Weekend Reading

There are many good articles this weekend. Here are a few:
The Quiet Coup” by Simon Johnson
Now the Long Run Looks Riskier, Too” by Mark Hulbert
It Pays to Understand the Mind-Set” by Robert Shiller
America’s liberals lay into Obama” by Edward Luce
Stocks Through a Wide-Angle Lens” by Lawrence C. Strauss
Money quote from the last article:

Now, while corporate-credit markets remain firmer than they were at their 2008 worst levels, debt values have backed up a bit without the close attention of equity markets. Bank-issued debt, in particular, has eroded in value without gaining much attention.
As a result, once again (nominally) high-grade corporate bonds are looking rather attractive by several measures.

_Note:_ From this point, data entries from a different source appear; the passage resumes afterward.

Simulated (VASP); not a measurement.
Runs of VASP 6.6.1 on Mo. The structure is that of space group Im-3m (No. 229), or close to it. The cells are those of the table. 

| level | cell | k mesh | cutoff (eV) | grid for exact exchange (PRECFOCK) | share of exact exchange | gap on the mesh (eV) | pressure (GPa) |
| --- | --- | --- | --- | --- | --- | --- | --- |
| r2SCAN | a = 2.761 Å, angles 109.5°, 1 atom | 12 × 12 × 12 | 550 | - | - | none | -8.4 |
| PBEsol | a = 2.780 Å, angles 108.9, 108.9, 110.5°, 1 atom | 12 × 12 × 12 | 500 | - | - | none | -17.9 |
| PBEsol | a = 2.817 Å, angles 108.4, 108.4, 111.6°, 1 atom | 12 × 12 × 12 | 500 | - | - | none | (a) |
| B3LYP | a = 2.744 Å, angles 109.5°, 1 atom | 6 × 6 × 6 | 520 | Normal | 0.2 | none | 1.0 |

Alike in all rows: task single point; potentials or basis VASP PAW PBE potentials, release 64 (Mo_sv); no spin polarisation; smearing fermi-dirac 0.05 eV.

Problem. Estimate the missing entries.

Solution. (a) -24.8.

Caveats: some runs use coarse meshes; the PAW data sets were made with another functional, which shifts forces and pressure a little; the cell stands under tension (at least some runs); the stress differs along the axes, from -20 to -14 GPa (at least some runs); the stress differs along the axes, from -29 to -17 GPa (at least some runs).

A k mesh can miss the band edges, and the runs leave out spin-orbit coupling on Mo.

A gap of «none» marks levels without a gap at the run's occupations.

J.P. Morgan Chase credit analyst Eric Beinstein last week noted that the high-grade bond benchmark is pricing in “a default rate of about 45%” over the next 10 years — and 10 years is the average life of the bonds in the index. He says this means a hypothetical investor could buy the components of the index, funding the purchase at the London Interbank Offered Rate, watch 45% of the bonds go bust, then recover only 20% of face value, and still break even for the decade.
The worst 10-year default rate for high-grade debt since 1980, he says, was 5%, implying the market is building in truly cataclysmic credit losses, in part because liquidity in this market remains so scarce.
This is an extended way of illustrating that — outside the ultra-high-quality slice of the market — corporate debt now should reward prudent risk-taking.